Since his rise to power in October 2019, Tunisian President Kais Saied has anchored his legitimacy in a prodigious crusade he claims to be waging against endemic corruption. Certainly widespread graft has for decades been a destabilizing force in Tunisia and a hindrance to its democratic consolidation. Tunisians have long perceived corruption as the third main problem in their country after unemployment and economic mismanagement, according to the Organisation for Economic Co-operation and Development.
Three years later, however, Saied’s words have been little more than a tool to legitimize the measures he has put in place since July 25, 2021, to monopolize power, including sacking the prime minister, dissolving Parliament, and staging a referendum this past July to further erode checks and balances.
Not only is Saied grinding down the sole democracy to emerge from the Arab Spring movements, he is also failing to fulfill the core promise on which he built his entire political platform. Corruption cannot be fought while a head of state operates unilaterally and undermines the independence of his country’s institutions. The hopes that led so many Tunisians to initially cheer for Saied’s power grab last year and supported the passage of his referendum a year later are built on a chimera.

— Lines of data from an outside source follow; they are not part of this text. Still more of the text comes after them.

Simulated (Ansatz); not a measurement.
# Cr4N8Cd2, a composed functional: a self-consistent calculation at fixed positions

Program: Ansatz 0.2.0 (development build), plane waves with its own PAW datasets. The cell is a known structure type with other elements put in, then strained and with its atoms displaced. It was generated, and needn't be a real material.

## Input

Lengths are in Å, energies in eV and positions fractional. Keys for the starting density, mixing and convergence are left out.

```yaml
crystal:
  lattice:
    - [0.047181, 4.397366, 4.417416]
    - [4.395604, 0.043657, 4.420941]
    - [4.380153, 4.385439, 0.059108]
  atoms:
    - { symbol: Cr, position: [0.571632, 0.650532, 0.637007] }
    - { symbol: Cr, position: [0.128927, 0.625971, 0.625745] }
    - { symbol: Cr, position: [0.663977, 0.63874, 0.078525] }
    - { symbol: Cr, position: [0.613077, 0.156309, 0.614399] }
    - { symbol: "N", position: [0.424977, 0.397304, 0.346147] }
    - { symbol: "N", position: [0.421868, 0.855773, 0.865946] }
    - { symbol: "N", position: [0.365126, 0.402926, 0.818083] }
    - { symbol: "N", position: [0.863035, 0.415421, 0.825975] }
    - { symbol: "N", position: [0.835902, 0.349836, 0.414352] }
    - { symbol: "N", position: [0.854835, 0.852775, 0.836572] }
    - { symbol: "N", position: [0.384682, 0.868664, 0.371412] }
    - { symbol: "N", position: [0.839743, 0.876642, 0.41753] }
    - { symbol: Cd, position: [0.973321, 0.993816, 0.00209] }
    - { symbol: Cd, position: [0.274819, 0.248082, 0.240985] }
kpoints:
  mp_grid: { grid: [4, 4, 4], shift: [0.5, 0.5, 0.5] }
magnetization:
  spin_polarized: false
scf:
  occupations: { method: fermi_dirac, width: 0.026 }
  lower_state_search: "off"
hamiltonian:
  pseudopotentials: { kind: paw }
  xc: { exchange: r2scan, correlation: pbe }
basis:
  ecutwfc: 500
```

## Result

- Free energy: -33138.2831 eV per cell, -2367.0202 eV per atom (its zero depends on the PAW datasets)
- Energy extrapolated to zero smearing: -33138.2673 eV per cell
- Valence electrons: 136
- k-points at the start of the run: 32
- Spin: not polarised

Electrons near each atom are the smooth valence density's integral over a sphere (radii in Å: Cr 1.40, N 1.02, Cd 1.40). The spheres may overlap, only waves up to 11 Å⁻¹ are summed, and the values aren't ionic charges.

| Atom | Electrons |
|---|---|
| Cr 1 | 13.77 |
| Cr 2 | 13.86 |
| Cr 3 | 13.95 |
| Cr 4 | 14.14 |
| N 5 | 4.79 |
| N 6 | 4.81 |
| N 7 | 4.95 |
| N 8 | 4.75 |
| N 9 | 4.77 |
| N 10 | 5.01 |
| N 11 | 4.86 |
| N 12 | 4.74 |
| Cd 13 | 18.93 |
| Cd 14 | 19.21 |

Saied’s populist slogans have not translated into any concrete actions to eradicate systemic corruption. A study published in October estimated that corruption is costing Tunisia 4 percent of its GDP, which would be $1.54 billion of its projected $38.5 billion GDP for 2022. Goods, including fuel and food items, are also smuggled into and out of the country, incurring some $4.2 billion in contraband profits transferred between Tunisia and neighboring Algeria and Libya alone. Oligopolies control the Tunisian market, and daily corruption is widespread, even as citizens struggle to make a living.
Fighting the Corruption Fighters
Instead of targeting the corrupt, Saied has been busy settling scores against individuals and entities opposing his dictatorial actions. Several opponents were subject to political trials in military court in recent months, even as the government fails to wage any serious campaign against the notoriously corrupt. (I, too, have been targeted: individuals whom my watchdog organization, Raqabah Observatory, has accused of corruption with what we believe is irrefutable evidence have filed 13 complaints against me as president of the group, including four convictions in absentia in the past 1 ½ months.)
Saied also is targeting the country’s independent regulatory bodies. In August 2021, he closed the headquarters of the National Anti-Corruption Body and referred its files to the Ministry of Interior. As a consequence, the system for declaring earnings and following up on cases of conflict of interest among senior state employees was suspended. In September 2021, he dissolved the Provisional Body for Monitoring the Constitutionality of Laws. He also has disrupted hundreds of open investigations, as well as procedures to protect whistleblowers, many of whom have thus become victims of reprisal. In March of this year, he issued a decree on “penal reconciliation,” which allows business owners to escape prosecution or conviction by payment of fines or the creation of national, regional, or local development projects.
Press freedom has shrunk, too, during the past year, and a new decree issued in September opens the door for serious crackdowns on journalists, bloggers, dissidents, and civil society activists, under the pretext of fighting disinformation and fake news.
Eroding Checks and Balances
Rooting out corruption requires rule of law, separation of powers, a free press, and protection of independent bodies tasked with monitoring public structures and exposing and reporting abuses. It is true that these conditions had not all been in place prior to Saied’s self-coup last year, but his draconian measures such as eroding checks and balances and discouraging whistleblowers are providing even more fertile ground for corruption, especially given Tunisia’s massive economic crisis. Food products are being rationed and store shelves are empty of staple goods as prices soar, exacerbated by grain shortages inflicted by Russia’s full-scale invasion of Ukraine in February. The fuel shortage also is worsening. The Tunisian government recently reached a preliminary agreement with the International Monetary Fund on a $1.9 billion loan.
At Raqabah Observatory, we have noticed a serious drop in the rate of response to public information requests we have directed to public bodies, falling from 93 percent response between July 25, 2020 and July 25, 2021, to only 59 percent in the same period from 2021 to 2022. We also have seen many judicial investigations into financial corruption disrupted amid Saied’s feud with judges, as he randomly sacked 57 of them in a June 1 purge of the judiciary, accusing them of corruption, adultery, and protecting terrorists.
Even before Saied’s election in 2019, Tunisia’s democracy had not achieved the desired development or social justice, mainly because of bureaucracy, corruption, and the failure of the government to carry out its central role of providing services to citizens. Over more than a decade, Tunisia has moved from a corrupt dictatorship under former President Zine al-Abidine Ben Ali prior to the revolution of 2011, then to a corrupt democracy, and now to a corrupt autocracy. The system has changed, but its essence, its deep state, and its rentier economic and financial elite have not.
Tunisia’s civil society forces must continue to stand up strongly for a restoration of democracy. It is particularly important for them to unite in the fight against this growing authoritarian turn of the new regime. There is no other way to address the corruption that is paralyzing the economy and bulldozing citizens’ livelihoods. The hollow one-man show that Saied has made out of the country will deepen the corruption crisis and sink its economy further.